More money must be invested in Britain’s overloaded transport system if the economy is to thrive, the CBI said today as it published a new survey of businesses and their staff.
The GfK NOP survey, conducted for the CBI with the support of Chiltern Railways and GNER, underscores transport’s vital importance to companies and employees. But it reveals widespread dissatisfaction with the nation’s infrastructure, and expectations that things will deteriorate further.
Fifty-one percent believe the reputation of the UK as a place to do business is being significantly harmed by transport problems, whilst 48 per cent said their company’s own reputation has suffered. Sixty-three per cent of companies in the survey said they expected the transport system to get worse in the next five years.
Forty-eight per cent of companies said that transport problems were having a substantial impact on their profitability.
The survey was released on the eve of the CBI’s Annual Conference in London, which features a transport session with Transport Secretary Alistair Darling, London Mayor Ken Livingstone and Highways Agency Chief Executive Archie Robertson.
The CBI believes the minimum needed to deliver improvements over the next decade is £300bn of public and private investment.
Sir Digby Jones, DG of the CBI, said: "Although transport spending has risen in recent years, there are decades of under-investment to deal with and it is clear that business still finds it far too difficult to get its goods to market and its people to work.
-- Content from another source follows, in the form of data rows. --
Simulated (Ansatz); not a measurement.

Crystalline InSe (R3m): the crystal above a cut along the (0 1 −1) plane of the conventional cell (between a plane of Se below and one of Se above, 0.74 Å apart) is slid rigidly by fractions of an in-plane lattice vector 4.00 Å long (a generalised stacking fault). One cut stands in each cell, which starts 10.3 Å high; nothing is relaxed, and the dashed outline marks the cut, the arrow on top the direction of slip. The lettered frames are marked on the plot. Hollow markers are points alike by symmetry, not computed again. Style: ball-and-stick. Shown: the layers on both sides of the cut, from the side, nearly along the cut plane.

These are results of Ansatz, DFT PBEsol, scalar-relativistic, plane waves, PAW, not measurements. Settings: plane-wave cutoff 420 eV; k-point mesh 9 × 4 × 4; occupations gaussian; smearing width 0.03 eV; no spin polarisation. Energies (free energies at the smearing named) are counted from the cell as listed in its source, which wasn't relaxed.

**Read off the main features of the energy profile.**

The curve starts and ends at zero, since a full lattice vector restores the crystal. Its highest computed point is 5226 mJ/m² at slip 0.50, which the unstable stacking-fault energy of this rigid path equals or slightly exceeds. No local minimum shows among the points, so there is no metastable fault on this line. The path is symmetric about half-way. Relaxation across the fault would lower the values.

"Companies, of all sizes and sectors, rely on an integrated transport network to keep the wheels of business turning. We should all make more efficient use of transport – but unless we invest more to renew and upgrade the network, the economy cannot reach its full potential.
"The Government must also ensure more is done now to improve the transport network if its ‘business-friendly’ credentials are to have any credibility."
But, of course, building more roads, and upgrading the existing ones, doesn’t improve matters, it makes them worse. Little investment is made into viable alternatives to the car in urban areas.